NICHOLAS WOODE-SMITH | Jewish identity not a licence to rewrite history

Genocide accusations against Israel misrepresent the conflict

Israeli Prime Minister Benjamin Netanyahu has embraced US President Donald Trump’s 20-point plan to end the war, which calls for Gaza’s demilitarisation and rules out any future governing role for Hamas.
Israeli prime minister Benjamin Netanyahu. The writer says there is no obligation for every Jew to support Netanyahu, Israel’s present government or every action of the Israeli Defence Forces, but that does not confer a right to rewrite Jewish history. (REUTERS/Ronen Zvulun/Pool/File Photo)

David Lewis is entitled to define his Jewishness however he pleases (“Jewish identity and dissent in the shadow of war”, May 12). He is right that Jews are not a political monolith. There is no obligation for every Jew to support Prime Minister Benjamin Netanyahu, Israel’s present government, or every action of the Israeli Defence Forces (IDF).

But that does not confer a right to Lewis to rewrite Jewish history. He begins by declaring his pride in South Africa “leading the charge” at the International Court of Justice against “the genocide being perpetrated against the Palestinian people”. He returns to the charge throughout, accusing Israel of having “already perpetrated” genocide in Gaza, and ending with the declaration: “Ethnic cleansing, genocide, war crimes. Not in my name.”

This is not a minor rhetorical flourish. It is the central accusation. And it is wrong. Genocide is not a synonym for war, civilian casualties, destruction, siege, displacement or even alleged war crimes. It is a specific legal and moral category requiring intent to destroy a protected group, in whole or in part.

Israel is not trying to exterminate Palestinians. Israel is fighting Hamas, the terrorist organisation that invaded Israel on October 7, massacred civilians, took hostages and then embedded itself among the population of Gaza.

This does not make every Israeli action correct. It does not mean Palestinian suffering is irrelevant. It does not absolve Israel of scrutiny. But a war against Hamas, fought in dense urban terrain against an enemy that uses civilian infrastructure as cover, is not genocide.

The evidence shows that the IDF has gone beyond what most countries would do to minimise civilian casualties. It created humanitarian corridors, provided immense amounts of aid, risked sensitive operations by prewarning civilian populations, and risked the lives of its own troops to spare the lives of civilians who very often ended up being terrorists in disguise.

Lewis misrepresents the realities of the war and naively portrays it as perhaps the most heinous crime that can be perpetrated. But the facts are not on his side. This was a war, not a genocide. A war, I might add, that Hamas started.

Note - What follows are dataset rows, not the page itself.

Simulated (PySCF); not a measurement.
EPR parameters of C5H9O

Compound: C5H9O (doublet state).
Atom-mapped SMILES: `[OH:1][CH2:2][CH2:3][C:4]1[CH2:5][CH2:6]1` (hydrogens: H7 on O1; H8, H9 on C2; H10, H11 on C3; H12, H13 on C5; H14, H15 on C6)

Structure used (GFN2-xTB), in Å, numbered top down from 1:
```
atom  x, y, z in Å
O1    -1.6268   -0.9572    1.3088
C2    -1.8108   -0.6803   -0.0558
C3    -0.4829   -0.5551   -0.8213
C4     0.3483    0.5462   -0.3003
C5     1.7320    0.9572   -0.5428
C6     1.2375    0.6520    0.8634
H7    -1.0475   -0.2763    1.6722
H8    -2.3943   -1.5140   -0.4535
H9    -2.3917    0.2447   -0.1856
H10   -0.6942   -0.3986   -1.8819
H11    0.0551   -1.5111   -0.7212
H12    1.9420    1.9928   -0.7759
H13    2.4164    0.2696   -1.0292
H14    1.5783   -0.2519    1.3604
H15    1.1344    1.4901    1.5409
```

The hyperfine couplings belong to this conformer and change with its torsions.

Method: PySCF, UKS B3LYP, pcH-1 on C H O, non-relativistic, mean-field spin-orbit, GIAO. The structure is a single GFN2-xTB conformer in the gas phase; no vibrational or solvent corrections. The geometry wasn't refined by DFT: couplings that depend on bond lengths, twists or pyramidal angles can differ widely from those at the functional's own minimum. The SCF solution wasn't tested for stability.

His historical argument is even weaker. Lewis attacks Adam Mendelsohn’s claim that “Jews are a people and deserve self-determination as do other peoples”, calling this a “glib and downright false” argument. He then says Jews were only “one small community among a multitude of peoples”, before making his most astonishing claim: “Never, before or since, has self-determination been granted on a land that was clearly also populated by another people.”

This is historical nonsense. Almost every act of national self-determination has occurred on land populated by more than one people. India and Pakistan were born from partition, amid Hindus, Muslims, Sikhs and others scattered across both proposed states. Ireland’s independence left Protestants and Catholics divided across contested borders. The Balkans are defined by overlapping national claims. Greeks, Turks, Armenians, Kurds, Poles, Germans, Ukrainians and Hungarians all know that nations do not fit neatly into clean moral boxes or tidy lines on a map.

Almost every act of national self-determination has occurred on land populated by more than one people.

Self-determination is rarely granted on empty land. It is usually claimed on land inhabited by minorities, rivals, neighbours, former rulers, recent migrants and ancient peoples.

The existence of Arabs in Palestine did not erase the Jewish claim to Israel. Nor did the Jewish claim erase the rights of Arabs already living there to life, property, dignity and equal protection under law. That is the tragedy: not that Jews sought self-determination in their ancestral homeland, but that Arab leaders rejected any Jewish right to life, independence or freedom in the region.

While, I might add, Arabs enjoy equal rights in Israel, holding high offices in a multicultural democracy, Jews don’t enjoy the same rights in neighbouring Arabic countries.

Lewis cites the displacement of Palestinians in 1948, but treats it as if it occurred in a vacuum. It did not. The UN proposed partition. Jewish leaders accepted it. Arab leaders rejected it. War followed. Israel declared independence. Surrounding Arab armies invaded in attempted war of extermination against the Jewish people. A true genocide. The local Arab population suffered terribly as brutal consequence of war. But to present 1948 as a one-sided act of Jewish theft is not history. It is propaganda.

Nor are Jews foreign interlopers in Israel. Judaism is bound to Jerusalem, Judea, Israel and Zion by scripture, language, archaeology, memory and continuous presence. Jews prayed towards that land. They mourned exile from it. They returned to it whenever they could. Their national identity was formed there. Divorcing Judaism from Israel is akin to divorcing Islam from Mecca.

Lewis writes affectionately of Jewish humour, challah, Passover songs and communal life. But Jewish memory is not only food, ritual and family warmth. It is also exile, pogroms, dhimmitude, ghettos, expulsions, blood libels, gas chambers and the hard lesson that Jews are safest when they are not dependent on the goodwill of others.

That is why Israel exists.

One may criticise Israel. One may criticise Netanyahu. One may mourn Palestinian suffering. One may demand better from any state, including the Jewish state. But one may not call Jewish self-determination uniquely illegitimate, call Israel’s defensive war genocide, and then present this as moral courage.

Lewis is right that there are many ways to be Jewish. None requires pretending Jews have no right to the land of Israel. None requires turning Hamas’s war into Israel’s crime. And none requires lending Jewish identity to the oldest lie of all: that Jews, uniquely among the peoples of the earth, have no right to defend themselves, no right to sovereignty, and no right to go home.

• Woode-Smith is a political analyst and author.